We’ve all heard stories of a well-off married couple, man and wife (using an outdated definition of marriage, but sufficient for our purposes), where the man dies unexpectedly. Turns out that he had no life insurance. Turns out he had $50K in credit card debt. Turns out he mortgaged the house and wasted it all in Vegas. Turns out, after all the figures come in, the wife is now hundreds of thousands of dollars in debt. We shake our heads and murmur a tsk tsk. How could he?
After all, they were living pretty well. House on the lake. Vacation home in the mountains. Beautiful children. Pretty well indeed. Tsk tsk.
This story, is, of course, an illustration of what’s happening to us as a nation, and to other peoples of other nations. Our partner, government, is doing us wrong. We lived our lives not completely ignorant of what was going on, but lazy enough not to stop it. We heard the warnings, but were not very motivated to heed them. We heard about the fiscal cliff a few years ago, not realizing that we sailed off the cliff in the 1950s or 1960s, maybe before, and now we are in free fall. They say it’s not the fall that kills you, but the sudden stop at the bottom, and our partner cares nary a bit.
As I look back over my fifty-plus year life in America, growing up in a medium-sized city, attending average public schools, going to public college, and working regular jobs as a regular guy, I’m realizing that a large proportion of my America was bought with borrowed money. Think about all the things that massive debt spending has, in part, purchased.
- Interstate and most other highways
- Public utilities
- Public schools
- Moonwalks and space exploration
- Agricultural advances
- Basic scientific research
- The Internet
- All things retirement
Tax revenues and borrowed money have been mixed to pay for these items, the proportions being muddled, but we can get an idea by looking at the Federal deficit over the years. Since 1930, the government has run deficits in 74 of the 87 years. (See historical figures published by OMB.) From 2006 to 2015, the average of deficits has been 770 billion dollars, per year.
Look at the items listed above, and ask how you have benefited from them in your life. Do you remember the construction of the Interstate Highway System? That was Federal money. Many public utility systems and public schools were financed in whole or part with Federal money. Did you take a shower today, with water from the public waterworks? We put men on the moon and sent probes to the outer planets using Federal money.

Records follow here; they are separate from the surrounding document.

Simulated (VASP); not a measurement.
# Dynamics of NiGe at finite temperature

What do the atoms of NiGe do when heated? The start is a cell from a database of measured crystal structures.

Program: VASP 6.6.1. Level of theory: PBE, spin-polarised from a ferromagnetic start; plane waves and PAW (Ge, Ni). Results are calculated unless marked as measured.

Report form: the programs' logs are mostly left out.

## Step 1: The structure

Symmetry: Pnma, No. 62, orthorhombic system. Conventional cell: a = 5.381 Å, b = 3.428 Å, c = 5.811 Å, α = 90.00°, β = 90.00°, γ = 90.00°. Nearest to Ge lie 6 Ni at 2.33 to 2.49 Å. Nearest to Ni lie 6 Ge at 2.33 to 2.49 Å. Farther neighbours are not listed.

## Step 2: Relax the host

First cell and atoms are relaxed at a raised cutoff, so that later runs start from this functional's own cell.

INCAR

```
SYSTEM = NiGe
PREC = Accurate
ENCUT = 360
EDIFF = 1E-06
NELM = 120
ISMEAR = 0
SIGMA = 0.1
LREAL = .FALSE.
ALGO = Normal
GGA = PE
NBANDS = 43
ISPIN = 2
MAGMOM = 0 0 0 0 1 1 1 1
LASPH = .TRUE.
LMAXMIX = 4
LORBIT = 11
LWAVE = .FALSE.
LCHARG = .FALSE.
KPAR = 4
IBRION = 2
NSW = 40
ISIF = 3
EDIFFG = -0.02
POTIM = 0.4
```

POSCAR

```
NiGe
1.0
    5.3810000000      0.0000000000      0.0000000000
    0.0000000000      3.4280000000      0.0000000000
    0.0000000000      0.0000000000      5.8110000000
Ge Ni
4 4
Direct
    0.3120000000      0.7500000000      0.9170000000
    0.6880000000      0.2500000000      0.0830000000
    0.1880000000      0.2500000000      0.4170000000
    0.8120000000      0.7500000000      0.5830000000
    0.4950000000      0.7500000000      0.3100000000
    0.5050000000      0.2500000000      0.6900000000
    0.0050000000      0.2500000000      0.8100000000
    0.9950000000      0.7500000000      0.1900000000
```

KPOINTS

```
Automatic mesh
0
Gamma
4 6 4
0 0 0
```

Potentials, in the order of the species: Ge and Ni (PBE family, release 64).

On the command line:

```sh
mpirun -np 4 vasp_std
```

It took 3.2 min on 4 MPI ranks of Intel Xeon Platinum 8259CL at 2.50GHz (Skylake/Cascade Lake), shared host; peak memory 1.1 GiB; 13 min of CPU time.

Farm subsidies from the federal government have kept many farmers in business, long enough anyway to sell out to conglomerates. Most everything we eat contains high fructose corn syrup made from corn grown on federally subsidized farms.
Basic scientific research is financed greatly by the government. If you don’t believe me, dig around on the National Science Foundation website and read their research solicitations. Much of this research has led to advances improving our lives.
And of course the Internet started out as a DARPA project, government funded. How could we live without all that spam and porn?
The retirement item is listed because Congress has wasted all the Social Security collections, and the trust fund is empty. Seniors are being paid out of current receipts, which includes borrowed money. Everything from condo farms in Florida to packs of adult diapers at the grocery are being financed through this deficit spending.
Now think about your youth. In 1972, I was just getting my peach fuzz, listening to "American Pie" on my AM radio. The government ran a 23 billion dollar deficit that year, about 11% of receipts. Can I consider that 11% of my 1972 was purchased with borrowed money? Eleven percent of "American Pie", "Heart of Gold", and even "Nights in White Satin" (considering foreign aid)?
In 1975, the deficit was 73 billion dollars, or about 24% of receipts. Can I consider that 24% of my Schwinn ten-speed was purchased with borrowed money? Twenty-four percent of my high school books (only slightly used), "Pick Up the Pieces", and my Joe Walsh albums?
In 1980, I was sitting in gasoline lines, waiting to pump gas with 14% borrowed money. In 1985, I was renting an apartment for $270 per month, 29% of it borrowed money.
The list goes on. The most depressing part of this is the realization that the government may have, inadvertently, financed 24% of disco. Bah!
The average ratio of deficit and receipts over my life is 15%. Could it be that 15% of my life was just purchased on a credit card? Could it be that a good-sized chunk of American prosperity was simply borrowed by a bunch of overweight Congressmen on the appropriations committee? What about Americans on welfare who live their lives on 100% borrowed Federal government money? Perhaps I’m lucky to have only suffered a15% devaluation.
We frequently hear conservatives pining for a return to the great America we grew up in. However, that America was bought on credit. A large part of it was not grounded in reality. We may never be able to recreate that, if we have to stick to a budget.
It seems then that the cheat of budget deficits is not all financial. We’ve been given, at interest, experiences that sane people in a real world would never have had, simply due to the cost. When I watched Neil Armstrong step onto the lunar surface on Sunday, July 20, 1969, (I remember it well, in black and white) it never occurred to me that a big part of it was financed with debt, and the space program would have not existed in a responsible world.
On top of all that disillusionment, deficit spending has financed a whole bunch of bad things, such as global warming research, corporate bailouts, multiple wars, and the entire Obama administration. I would like to think that eliminating deficit spending would cut the bad stuff first, but I’m probably being naïve.
This evening, think back over your life and consider all the things that were bought with borrowed money. Has this diminished the value and meaning of your life by some fraction? The America we loved was, at least partially, no better than an impulse buy. We long for the Beaver Cleaver days, knowing full well they were a fantasy. But the real life we had was also part fantasy!